Challenging commercial environment for new US liquefaction projects seen persisting
LNG | Natural Gas 18 Nov 2019 | 21:50 UTC Houston spglobal.com
Liquefaction capacity growth expected to slow after next year
Developers shouldn't expect past benefits to continue: Deloitte
Houston — Advancing new US LNG export projects to ease the tightness in global supply in the early to mid-2020s will be challenging due to decades of low prices in end-user markets and greenfield developers' continued difficulty signing long-term offtake contracts, Deloitte said in a global energy outlook issued Monday.
The view is largely in line with S&P Global Platts Analytics' expectations that US liquefaction capacity growth will slow after next year, reflecting the uncertainty over when many of the projects that are to make up the second wave of American terminals will begin construction, if at all. Four US projects could hear later this week whether they will receive permit certificates, though none has announced a final investment decision.

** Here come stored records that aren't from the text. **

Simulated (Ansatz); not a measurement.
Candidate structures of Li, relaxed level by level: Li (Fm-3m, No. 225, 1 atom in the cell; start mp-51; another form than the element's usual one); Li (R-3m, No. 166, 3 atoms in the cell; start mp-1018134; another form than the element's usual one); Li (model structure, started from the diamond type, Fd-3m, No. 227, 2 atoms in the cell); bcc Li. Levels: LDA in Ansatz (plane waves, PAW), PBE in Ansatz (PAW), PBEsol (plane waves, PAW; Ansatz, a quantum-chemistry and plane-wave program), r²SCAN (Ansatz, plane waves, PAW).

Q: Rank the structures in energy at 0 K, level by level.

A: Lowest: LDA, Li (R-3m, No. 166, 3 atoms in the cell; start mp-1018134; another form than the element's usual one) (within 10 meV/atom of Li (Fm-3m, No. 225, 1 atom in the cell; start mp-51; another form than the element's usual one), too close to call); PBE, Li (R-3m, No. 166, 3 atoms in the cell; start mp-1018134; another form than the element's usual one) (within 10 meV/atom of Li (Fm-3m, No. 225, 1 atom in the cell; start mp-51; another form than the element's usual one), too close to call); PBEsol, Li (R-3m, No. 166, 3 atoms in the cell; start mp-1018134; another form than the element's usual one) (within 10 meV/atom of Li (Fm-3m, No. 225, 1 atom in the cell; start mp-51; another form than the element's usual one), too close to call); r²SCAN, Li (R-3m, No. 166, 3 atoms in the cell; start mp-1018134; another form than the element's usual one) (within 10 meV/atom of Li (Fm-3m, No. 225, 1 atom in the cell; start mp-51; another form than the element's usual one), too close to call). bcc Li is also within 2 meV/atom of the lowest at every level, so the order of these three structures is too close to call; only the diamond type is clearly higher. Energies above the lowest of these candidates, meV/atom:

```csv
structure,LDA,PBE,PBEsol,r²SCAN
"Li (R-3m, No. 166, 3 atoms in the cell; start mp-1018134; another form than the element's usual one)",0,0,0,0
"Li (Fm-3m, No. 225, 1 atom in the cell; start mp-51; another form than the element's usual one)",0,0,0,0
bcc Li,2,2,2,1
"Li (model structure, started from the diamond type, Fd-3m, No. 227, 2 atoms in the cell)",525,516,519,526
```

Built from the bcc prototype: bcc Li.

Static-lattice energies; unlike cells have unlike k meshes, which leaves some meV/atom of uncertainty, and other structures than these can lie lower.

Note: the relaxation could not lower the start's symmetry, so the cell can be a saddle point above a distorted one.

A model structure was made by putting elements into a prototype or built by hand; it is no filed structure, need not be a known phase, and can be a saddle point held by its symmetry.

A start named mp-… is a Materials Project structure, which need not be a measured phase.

In the meantime, the surge in capacity that began in 2016 with the first exports from Cheniere Energy's Sabine Pass terminal in Louisiana will continue, based on the schedule for bringing online additional trains tied to the first wave of projects.
"A number of projects were sanctioned in 2019, both in the United States and internationally, but most were either brownfield or sold without long-term offtake contracts," Deloitte said in its 2020 oil, gas, and chemical industry outlook. "This is not an option for greenfield developers relying on project financing."
US LNG deliveries have picked up significantly in recent weeks, averaging 7.8 Bcf/d so far in November, as many shippers likely slow-steamed or floated cargoes in October, targeting the steep October-November market contango, Platts Analytics data show.
However, the substantial increase in deliveries has also weighed heavily on LNG prices, with the Platts JKM, the benchmark price for spot-traded LNG in Northeast Asia, now trading under $6/MMBtu for January deliveries, the lowest January price since Platts began assessing the price in 2009. The ramp up in deliveries was led by Europe, which has taken 4.1 Bcf/d of US LNG so far this month, followed by Asia, which took 3.4 Bcf/d, Platts Analytics data show.
According to Deloitte, exports could hit 10 Bcf/d over the next year or two. Platts Analytics expects US LNG exports to reach 10.8 Bcf/d in December 2020. After that, exports are expected to fall to 8.5 Bcf/d in May 2021, before rebounding to 10 Bcf/d in October 2021. By December 2023, Platts Analytics forecasts that US LNG exports will reach 14 Bcf/d, representing a 40% increase since 2021 versus growth of 100% during the last two years.
"While European and Asian prices are at decade lows, Henry Hub prices remain even lower, supporting the competitiveness of US LNG exports into a soft global gas market," Deloitte said. "This has cut into profits for existing exporters, but it poses a bigger challenge for project developers looking to sanction in 2020 -- and it is not the only headwind on the horizon."
While there has been an overall uptick in 2019 in commercial activity -- with NextDecade, Venture Global, Tellurian and Cheniere announcing long-term agreements tied to new supply -- only two final investment decisions have been reached among more than a dozen active US projects. A third FID was made on a new train at an existing facility. This year was expected to be critical because of the length of construction and efforts to meet global demand next decade.
Going forward, Deloitte said it will be harder for new US projects to benefit from some of the factors that allowed existing projects to advance to construction, such as uniquely flexible contracts and less-volatile delivered costs than many competing oil-indexed projects.
"While the US gas market remains a key strength for domestic developers, the contract terms are no longer as differentiated as they once were, with competitors willing to provide flexibility in a buyers' market," Deloitte said. "Add in tariffs and low oil prices, US cargo pricing is not as attractive as it once was."